All that year I went to the magazine stand every three weeks to get Friedman’s latest column. I stood there reading it because I had budgeted so tightly for college that buying it was a luxury. The next summer I worked in a mine in northern Canada to earn money for my last year of college. I made a lot of overtime money and felt flush enough to actually buy an occasional Newsweek. So one weekend, when I calculated that Friedman’s latest column would be on the stands, I hitchhiked 40 miles from my mining camp to Thompson, Manitoba, to buy the latest copy. Imagine my disappointment when I opened the Newsweek and saw that the article was by Wallich. Newsweek must have had a different summer rotation.

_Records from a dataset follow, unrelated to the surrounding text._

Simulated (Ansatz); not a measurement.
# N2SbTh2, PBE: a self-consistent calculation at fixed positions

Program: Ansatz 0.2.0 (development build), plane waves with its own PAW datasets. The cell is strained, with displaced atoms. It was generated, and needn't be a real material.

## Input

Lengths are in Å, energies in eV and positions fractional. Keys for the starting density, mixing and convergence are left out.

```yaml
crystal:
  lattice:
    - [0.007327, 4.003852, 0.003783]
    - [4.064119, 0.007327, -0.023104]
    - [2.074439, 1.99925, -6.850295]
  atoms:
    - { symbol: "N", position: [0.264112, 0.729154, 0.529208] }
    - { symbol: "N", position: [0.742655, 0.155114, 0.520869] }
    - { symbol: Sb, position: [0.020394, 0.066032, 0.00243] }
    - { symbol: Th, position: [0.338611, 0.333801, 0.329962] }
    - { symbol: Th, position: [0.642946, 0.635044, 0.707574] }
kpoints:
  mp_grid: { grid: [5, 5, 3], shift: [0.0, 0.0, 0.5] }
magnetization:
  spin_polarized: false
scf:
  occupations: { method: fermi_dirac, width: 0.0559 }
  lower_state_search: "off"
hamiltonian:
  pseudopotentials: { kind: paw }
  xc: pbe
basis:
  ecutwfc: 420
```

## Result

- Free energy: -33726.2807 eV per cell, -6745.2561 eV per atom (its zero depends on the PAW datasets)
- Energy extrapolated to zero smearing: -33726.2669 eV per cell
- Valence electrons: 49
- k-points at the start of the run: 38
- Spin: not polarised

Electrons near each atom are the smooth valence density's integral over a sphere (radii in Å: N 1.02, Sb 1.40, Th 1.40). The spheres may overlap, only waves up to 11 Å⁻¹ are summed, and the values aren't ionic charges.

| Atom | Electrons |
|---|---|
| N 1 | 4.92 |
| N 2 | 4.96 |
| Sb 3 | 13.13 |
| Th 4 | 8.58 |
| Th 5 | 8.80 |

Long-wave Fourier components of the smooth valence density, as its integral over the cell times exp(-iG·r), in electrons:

A few times in the 1960s I saw Friedman on TV, and I read everything about him I could find. This guy seemed special. Although he was a good writer, Ayn Rand was better and Murray Rothbard was at least as good. So that wasn’t it. What was it?

Niceness Underrated

He was nice; and he didn’t isolate himself among those who agreed with him but, instead, stepped out in the bigger world. I know that niceness doesn’t mean much to many people who spend their lives steeped in ideas, but it meant a lot to me. I had already sensed, from reading and reading about Rand and Rothbard, that there seemed to be a package deal in libertarianism: to hold the idea of freedom in the world, one needed to attack those who disagreed and surround oneself with those who agreed. I didn’t want to be that way. I had always wanted to be nice and, except for the few months after I read The Fountainhead, when I announced to my mother that I would no longer go to the supermarket for her because that would be self-sacrifice, I was nice.

I also wanted to avoid the kind of isolation from intellectual and generational equals that Rand and Rothbard had chosen, and to be in the bigger world. I later saw, when watching Friedman’s TV series Free to Choose in 1980, just how well Friedman did at disagreeing without being disagreeable. He welcomed all comers, no matter how they disagreed, and he never hit below the belt. I was becoming this way too, but he helped me get there faster.

None of this is to say that Friedman was a cream puff who would never speak truth to power. Two of my three favorite stories from his and Rose Friedman’s book Two Lucky People illustrate that. The first was his challenging General William Westmoreland when Westmoreland, who favored the draft, referred to volunteers as mercenaries. Friedman countered that if Westmoreland insisted on calling volunteers “mercenaries,” Friedman would insist on calling draftees “slaves.” Many people in recent months have repeated this story and I quote the story at length in my article, “Milton Friedman: A Tribute” (at http://antiwar.com/henderson/?articleid=10042).

The second is told less often but is even more impressive. In September 1971 Friedman and his former University of Chicago colleague George Shultz, then the administrator of President Nixon’s price controls, had a discussion with Nixon in the Oval Office. As Friedman was about to leave, Nixon said the price controls would be ended soon, adding, “Don’t blame George for this monstrosity.” Friedman answered, “I don’t blame George. I blame you, Mr. President.”